Bob Dylan, the poet laureate of rock’n’roll seems stuck for inspirational lyrics in his new album
Being Bob Dylan can be a heavy burden. Here is a legend whose lyrics have been a generation’s anthem. He wields so much influence on rock’n’roll that he was not only dubbed its poet laureate, but also awarded a Pulitzer citation for his contribution to pop culture. He’s traversed genres like a cross-country athlete—from blues and gospel to jazz and swing to folk and country. More newsprint and reel has been devoted to his life than any other musician. And a moniker, Dylanology, has been institutionalised to surf his vast repertoire of political, social and philosophical ditties.
So, when creating a new album, does Dylan compete with his own legend or just ride on his rep? He’s seen everything, done everything and been everywhere. Does he even need to come out with an album, for crying out loud! Well, French director Olivier Dahan could take some credit for this one. It was his request for a single for an upcoming film that started it all.
It’s perhaps unfair to expect a mind-blowing album from Dylan each time. But don’t think he’s reached artistic complacency. By turns, his latest album, Together Through Life, both delights and disappoints. It is a twilight tale of wistful melodies—an inference drawn from I Feel a Change Comin, in which he cites “the fourth part of the day’s already gone” from Nehemiah 9:3. This song also contains the most Dylanesque moments in the album. The rest of the songs suffer lyrically. That could be because all but one have been co-written with Robert Hunter, of The Grateful Dead fame. Their previous collaboration on Down In The Groove (1988), too, hadn’t gone down well with his fans.

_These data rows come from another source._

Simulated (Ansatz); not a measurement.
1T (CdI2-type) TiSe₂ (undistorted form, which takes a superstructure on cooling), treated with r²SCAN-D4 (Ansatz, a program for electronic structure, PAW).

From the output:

Most of the songs swagger on a bluesy note. Dylan’s vocals sound heavily sandpapered now, so he growls and croaks in the first track, Beyond Here Lies Nothin. The next track, Life Is Hard, a heartbreaking country-folk ditty, is what appears in Dahan’s movie. Shake Shake Mama and Jolene (not the Dolly Parton one) add some tango and bounce to an otherwise relaxed album. Check out Dylan’s gleeful sarcasm on It’s all Good. The menacingly sweet If You Ever Go to Houston will make you want to break into a waltz, not in the least because of the rhythmic twangs of Tom Petty guitarist Mike Campbell.
This is an album in which Dylan muses on life passing by and the inevitable meeting with the Grim Reaper. But he elegantly peppers the album with sardonic and romantic jokes to elevate the mood.